Hong Kong Dots the Eyes
City plays host to the largest Asian jewelry exhibition in history
By Michael Hart -- Tradeshow Week, 10/11/2004
Hong Kong—In most cases, tradeshows in the United States begin fairly unceremoniously: Somebody opens the door and starts scanning badges.
Mexican tradeshows start — typically, albeit very ceremoniously — with a number of stem-winding speeches by important figures before somebody cuts a ribbon with a big, big pair of scissors.
In China, they save the speeches for later, but there is indeed a ceremony: The eyes get dotted. So it was Sept. 19 as CMP Asia President and CEO Peter Sutton and a handful of Hong Kong jewelry industry association leaders each took paintbrushes and applied red paint to the eyes of a pair of huge, elaborate lion masks.
"If you don't do that, the lion can't move," said Jennifer Law, regional corporate communications manager for CMP Asia.
Nor, apparently, could the September Hong Kong Jewellery & Watch Fair, Asia's largest jewelry show, open at the Hong Kong Convention and Exhibition Centre — until a couple of dozen acrobats dressed as lions and dragons, and a dozen percussionists, conducted a traditional, very noisy, parade throughout the 64,000 square meter (690,000 square foot) center. "It drives away the devil," Law said.

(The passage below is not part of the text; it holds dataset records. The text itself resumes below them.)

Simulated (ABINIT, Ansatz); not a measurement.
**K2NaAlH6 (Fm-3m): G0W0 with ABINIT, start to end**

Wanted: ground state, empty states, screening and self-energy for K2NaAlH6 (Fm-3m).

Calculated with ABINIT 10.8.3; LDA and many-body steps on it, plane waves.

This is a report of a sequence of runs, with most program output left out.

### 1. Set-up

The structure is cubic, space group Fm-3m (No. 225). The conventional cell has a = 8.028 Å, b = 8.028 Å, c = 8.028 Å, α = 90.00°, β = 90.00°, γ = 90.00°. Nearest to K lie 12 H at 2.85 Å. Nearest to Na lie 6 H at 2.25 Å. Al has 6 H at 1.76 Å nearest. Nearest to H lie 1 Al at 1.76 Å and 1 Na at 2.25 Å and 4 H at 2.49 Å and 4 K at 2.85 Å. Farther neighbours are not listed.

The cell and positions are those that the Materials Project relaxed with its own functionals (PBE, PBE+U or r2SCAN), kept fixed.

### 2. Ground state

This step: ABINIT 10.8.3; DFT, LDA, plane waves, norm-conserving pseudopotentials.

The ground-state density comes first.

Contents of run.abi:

That's about all it drove away as 37,755 attendees poured into the convention center and more than 1,900 exhibitors crammed into booths set up not only in seven exhibit halls and 52 meeting rooms, but along the walls of almost every corridor and hallway in the building.
"We can't really grow it much more," said Sutton of the exhibition, which CMP Asia produces annually, along with another jewelry show in Hong Kong and two in mainland China.
Sutton's remarks might appear to provide confirmation of the conventional wisdom that China and East Asia are the next frontiers, the next great opportunities for tradeshow growth. But as he and others familiar with Asia point out, it's not that simple.
"China's always been the next frontier," said Stephen Sind, president and CEO of Global Event Strategies, who has worked in the Asian trade fair world for decades. "The frontier opened up in 1980 and it's evolved since then."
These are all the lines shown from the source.